Sunday, September 9, 2007

The Dollar, The Yen and the Short End of the Curve

There are three charts that are particularly important right now. The dollar may hem the Fed in. The Yen is a proxy for the carry trade. And the SHYs are the ETF that tracks the short end of the Treasury market (1-3 years).

The dollar has been and is in terrible shape. Here is the daily chart. Notice the dollar started selling off in mid-August and is currently testing critical technical levels. The 20 day SMA has an upward trajectory, but recent price action makes the continuation of this trend a near impossibility. In addition, the 50 and 200 day SMAs are moving lower.



The dollar has been in a downtrend for the last year and a half. All of the simple moving averages are heading lower, and the shorter SMAs are below the longer SMAs. Finally, the dollar is below all three SMAs. These last two observations indicate the most likely downward trajectory is down. This could hem the Federal Reserve's policy options, as a drop in interest rates would most likely negatively impact the dollar.



The yen spiked up in mid-August, sold-off on some basic profit taking, then rallied strongly on Friday on the weak employment report. The 20 and 50 day SMAs are all moving higher and the current price action is above these SMAs, indicating a strong possibility of further appreciation.

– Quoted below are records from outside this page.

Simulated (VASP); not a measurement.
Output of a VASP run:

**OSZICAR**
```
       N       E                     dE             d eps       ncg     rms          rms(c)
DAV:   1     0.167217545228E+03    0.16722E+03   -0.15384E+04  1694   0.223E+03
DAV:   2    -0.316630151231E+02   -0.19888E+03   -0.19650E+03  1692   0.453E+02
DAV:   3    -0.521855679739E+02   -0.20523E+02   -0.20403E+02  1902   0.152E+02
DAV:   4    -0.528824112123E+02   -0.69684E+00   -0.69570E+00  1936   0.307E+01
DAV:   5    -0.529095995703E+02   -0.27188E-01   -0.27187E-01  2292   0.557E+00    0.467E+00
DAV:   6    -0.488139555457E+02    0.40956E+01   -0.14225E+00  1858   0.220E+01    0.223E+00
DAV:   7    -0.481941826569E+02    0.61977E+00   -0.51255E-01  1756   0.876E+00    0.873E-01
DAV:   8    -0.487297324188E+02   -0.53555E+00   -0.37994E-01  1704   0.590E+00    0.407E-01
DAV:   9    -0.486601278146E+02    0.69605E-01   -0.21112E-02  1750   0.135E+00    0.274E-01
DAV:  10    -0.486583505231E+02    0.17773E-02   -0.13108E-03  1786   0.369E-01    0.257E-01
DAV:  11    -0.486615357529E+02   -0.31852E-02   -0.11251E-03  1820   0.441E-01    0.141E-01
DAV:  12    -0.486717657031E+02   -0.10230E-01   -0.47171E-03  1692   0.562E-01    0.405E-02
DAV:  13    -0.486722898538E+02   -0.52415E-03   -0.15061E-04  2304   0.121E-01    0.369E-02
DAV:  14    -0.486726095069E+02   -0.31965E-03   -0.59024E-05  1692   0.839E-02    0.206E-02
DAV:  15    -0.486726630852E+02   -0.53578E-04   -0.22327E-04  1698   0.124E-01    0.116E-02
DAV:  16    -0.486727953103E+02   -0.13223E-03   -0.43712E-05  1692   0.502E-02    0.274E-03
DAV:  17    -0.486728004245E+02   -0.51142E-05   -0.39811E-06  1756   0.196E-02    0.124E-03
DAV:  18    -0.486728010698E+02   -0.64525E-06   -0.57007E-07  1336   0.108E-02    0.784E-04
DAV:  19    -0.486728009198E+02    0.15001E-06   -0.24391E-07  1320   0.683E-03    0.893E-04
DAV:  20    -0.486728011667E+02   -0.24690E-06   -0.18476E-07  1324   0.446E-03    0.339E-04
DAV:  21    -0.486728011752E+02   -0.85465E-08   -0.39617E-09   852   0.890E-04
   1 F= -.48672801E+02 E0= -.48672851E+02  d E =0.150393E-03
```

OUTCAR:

The long-term chart indicates the yen may be breaking a long-term downtrend. The yen rallied above long-term resistance, consolidated above that line, and then started to advance again. Notice the 20 and 50 SMAs are all making a turn into positive territory. Assuming the carry-trade is disappearing, expect this trend to continue.



The short end of the Treasury started to rally in mid-June. The rally has continued as investors have sought safety and stability in the short-end of the curve.



The short-end of the curve has been rallying for the few years, largely because of the Fed's rate increases.